Published: 29.03.2023
On the surface smart city solutions seem to be simple dashboards with tables and graphs, however, behind these visual engagement of information lies a complex communication infrastructure that makes implementing smart cities so challenging.
The infrastructure often consists of sensors, gateways, and servers located in different physical networks and managed by external third-parties entities with their own networks. All these systems have to be connected reliably and securely. This allows the connected machines to communicate with one another collecting data and presenting it timely and accurately on a city's dashboard. Especially in our tumultuous times, this dynamic system has to run seamlessly and securely while most cities have limited operational costs.
Moreover, connecting multiple networks in a city with its countless vendors and suppliers make things more complicated than in the usual cloud environment. How to enforce communication encryption? How to manage application containers in several local area networks? How to maintain firewall and network configuration? How to manage trust between parties? These are only a few questions you have to answer to implement a smart city solution.
Most of the aforementioned problems stem from the fact that there is no global connectivity in IPv4 networks and IPv6 is still not widely used. It is easy to manage network configuration, application containers, and trust within a single local area network: state-of-the-art IT automation tools (e.g. Ansible) work as usual within such a network. The good old way of providing global connectivity is VPN, but VPN configuration might be complicated for the large number of local area networks. The modern solution to this problem is overlay peer-to-peer networks. Staex is such a network. Let's find out how Staex solves the aforementioned problems.
Some application container orchestrators and some industrial systems' protocols (e.g. ModBus) that are used by sensors and other appliances were designed under the assumption that the local network is secure. To make their usage secure over several local area networks that are bridged together using global network Staex encrypts every piece of data that is sent over the network and also includes only those devices in the network that have valid public key certificates. In addition to that, each device's public key is also the address of the device which makes it impossible to duplicate the device's address without duplicating its private key.
When it comes to application container management there are two ways of doing this in Staex. First, you may
assign a unique IP address to each device in Staex network and use it instead of real IP addresses of the devices in whatever container management tool you use. Second, you can use a built-in service orchestrator and batch job scheduler to run applications on any device in the Staex network. This orchestrator doesn't offer all the features that Kubernetes has but it is good enough for running services and running one-shot commands and periodic batch jobs and also it is lightweight enough to run on resource-constrained single-board computers.

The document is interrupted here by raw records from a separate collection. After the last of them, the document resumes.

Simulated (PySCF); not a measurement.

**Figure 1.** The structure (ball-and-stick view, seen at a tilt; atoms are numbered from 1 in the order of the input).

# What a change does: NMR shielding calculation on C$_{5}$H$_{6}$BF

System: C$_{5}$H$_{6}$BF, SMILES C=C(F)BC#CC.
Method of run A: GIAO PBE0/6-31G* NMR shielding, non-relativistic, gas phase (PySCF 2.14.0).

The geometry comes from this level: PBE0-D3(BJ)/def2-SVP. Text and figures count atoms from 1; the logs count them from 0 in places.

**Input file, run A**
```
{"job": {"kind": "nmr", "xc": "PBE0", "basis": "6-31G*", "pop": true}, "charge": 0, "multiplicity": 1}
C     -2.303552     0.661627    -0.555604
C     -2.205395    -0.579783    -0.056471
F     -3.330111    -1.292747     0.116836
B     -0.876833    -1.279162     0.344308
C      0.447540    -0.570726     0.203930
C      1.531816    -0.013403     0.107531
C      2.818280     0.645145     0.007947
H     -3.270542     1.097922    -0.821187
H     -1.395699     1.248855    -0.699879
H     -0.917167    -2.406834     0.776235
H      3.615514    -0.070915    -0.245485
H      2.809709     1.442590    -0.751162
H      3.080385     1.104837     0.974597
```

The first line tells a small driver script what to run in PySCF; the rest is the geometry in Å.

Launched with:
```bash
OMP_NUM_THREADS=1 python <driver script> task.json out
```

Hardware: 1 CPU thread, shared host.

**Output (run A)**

Finally, Staex manages the trust between multiple parties using certificates. For each device in the network any number of certificates can be specified as trusted. Usually there is one certificate for each party. Trusting the certificate means that a device can access services that run on the devices with this certificate.
Staex in collaboration with regio iT built a smart city solution in the city of Aachen, Germany. Staex provided global connectivity between several sites. The data was collected from multiple sources, stored in a centralized database, and then presented on a public
dashboard of the city of Aachen. Technology stack that was used before Staex included a VPN for each site and Kubernetes for application container management. Deploying Staex allowed the city to discard hard-to-maintain VPNs and replace Kubernetes with a simpler alternative with no coordinator nodes and control plane. The net effect was the radical simplification of the infrastructure and reduction of the installation and maintenance cost by roughly 70% mainly due to a smaller number of DevOps engineers needed to install, configure, and maintain the system.